This project is read-only.

URL Argument Parsing Failing on encoded '&' -- %26 or &

Jul 28, 2009 at 7:53 PM

In HttpHelper.cs : 103, the IsAmp function is used to determine when a new URL argument is starting and the current one should simply be added to the collection.

There are two special checks for encoded '&' characters (URL Encoded=%26 and HTML Encoded=&) that advance the string index automatically. While I don't quite fully understand why these checks are necessary, I do know that they currently cause the IsAmp function to return true and therefore that they are the start of a new argument (this is certainly not the case for %26, & is debatable, although I don't necessary agree with that special case).

Here is the new and improved IsAmp function (which I will submit as a patch) which simply adds 'return false;' to the code blocks that run within he two special case 'if' statements.

        private static bool IsAmp(string queryStr, ref int index, out int outIndex)
        {
            outIndex = index;
            if (queryStr[index] == '%' && queryStr.Length > index + 2 && queryStr[index + 1] == '2' &&
                queryStr[index + 2] == '6')
            {
                outIndex += 2;
                return false;
            }
            else if (queryStr[index] == '&')
            {
                if (queryStr.Length > index + 4
                    && (queryStr[index + 1] == 'a' || queryStr[index + 1] == 'A')
                    && (queryStr[index + 2] == 'm' || queryStr[index + 2] == 'M')
                    && (queryStr[index + 3] == 'p' || queryStr[index + 3] == 'P')
                    && queryStr[index + 4] == ';')
                {
                    outIndex += 4;
                    return false;
                }
            }
            else
                return false;

            return true;
        }
Does anyone not agree with this change? As it curently is (only one return false; after that lone else), I can't see how someone could ever provide '&' as a part of a URL argument value.
Aug 10, 2009 at 10:50 AM

Can you provide a testcase when this change is needed? As I see it, it would break the url decoding 

Aug 10, 2009 at 6:53 PM

I wasn't really sure the use case for the & check (I assumed you wanted to handle the case where someone HTML encoded it instead).. so I'll focus on the %26 case.

FYI: I am able to reproduce this even on today's latest source (25767).
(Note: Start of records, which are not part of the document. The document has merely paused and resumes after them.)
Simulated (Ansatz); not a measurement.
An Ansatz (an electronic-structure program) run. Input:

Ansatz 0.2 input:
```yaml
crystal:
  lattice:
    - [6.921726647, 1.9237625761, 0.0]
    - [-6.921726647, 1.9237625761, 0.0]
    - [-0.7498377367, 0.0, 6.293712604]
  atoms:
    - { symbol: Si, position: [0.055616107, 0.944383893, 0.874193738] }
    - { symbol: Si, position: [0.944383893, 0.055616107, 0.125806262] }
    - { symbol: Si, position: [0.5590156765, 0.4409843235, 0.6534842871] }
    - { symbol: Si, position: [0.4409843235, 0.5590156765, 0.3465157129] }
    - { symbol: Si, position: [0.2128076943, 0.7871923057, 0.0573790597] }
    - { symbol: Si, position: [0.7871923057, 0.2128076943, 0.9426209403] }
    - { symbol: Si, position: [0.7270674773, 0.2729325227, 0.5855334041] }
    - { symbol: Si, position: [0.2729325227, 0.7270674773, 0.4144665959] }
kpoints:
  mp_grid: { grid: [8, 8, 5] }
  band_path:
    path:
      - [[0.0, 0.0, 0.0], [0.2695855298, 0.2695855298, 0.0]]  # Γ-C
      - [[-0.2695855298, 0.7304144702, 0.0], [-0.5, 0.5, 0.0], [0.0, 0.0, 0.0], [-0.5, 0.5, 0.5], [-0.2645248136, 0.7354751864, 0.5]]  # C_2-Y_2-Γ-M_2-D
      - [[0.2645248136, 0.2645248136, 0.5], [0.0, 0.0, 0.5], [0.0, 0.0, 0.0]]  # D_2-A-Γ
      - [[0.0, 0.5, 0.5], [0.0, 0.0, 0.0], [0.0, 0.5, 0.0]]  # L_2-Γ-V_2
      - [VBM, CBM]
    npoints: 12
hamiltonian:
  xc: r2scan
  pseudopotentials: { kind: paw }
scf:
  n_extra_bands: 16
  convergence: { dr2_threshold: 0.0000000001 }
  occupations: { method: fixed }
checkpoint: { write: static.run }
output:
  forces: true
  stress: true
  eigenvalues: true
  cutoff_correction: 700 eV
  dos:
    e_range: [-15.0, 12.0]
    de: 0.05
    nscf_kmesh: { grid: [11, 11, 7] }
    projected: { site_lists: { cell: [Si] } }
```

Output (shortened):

I loaded up the trunk solution and ran Tutorial1 with a small modification to the /hello response logic:

            if (request.Uri.AbsolutePath == "/hello")
            {
                System.Text.StringBuilder sb = new System.Text.StringBuilder();
                sb.AppendLine("Hello to you too!<br/><br/>");

                sb.AppendLine("Params:<br/>");
                foreach (HttpInputItem param in request.Param)
                    sb.AppendLine(param.ToString() + "<br/>");

                context.Respond(sb.ToString());
            }

For the following URL you would expect to see    testparam = here&there    printed out (because that is the output format of the ToString() method on HttoInputItem) but that is not what happens.

http://localhost:8081/hello?testparam=here%26there

Here is the actual output:

Hello to you too!

Params:
testparam = here
= there

The parsing code (as it) treats the encoded & (%26) as an actual & and therefore starts parsing a new parameter (which results in the broken testparam parameter and the blank name for the there value).

The code change I made above was simply to returns false; after the %26 and &amp; checks (meaning this character (and those I'm advancing in outIndex are not specifying the start of a new parameter).

I hope this helps.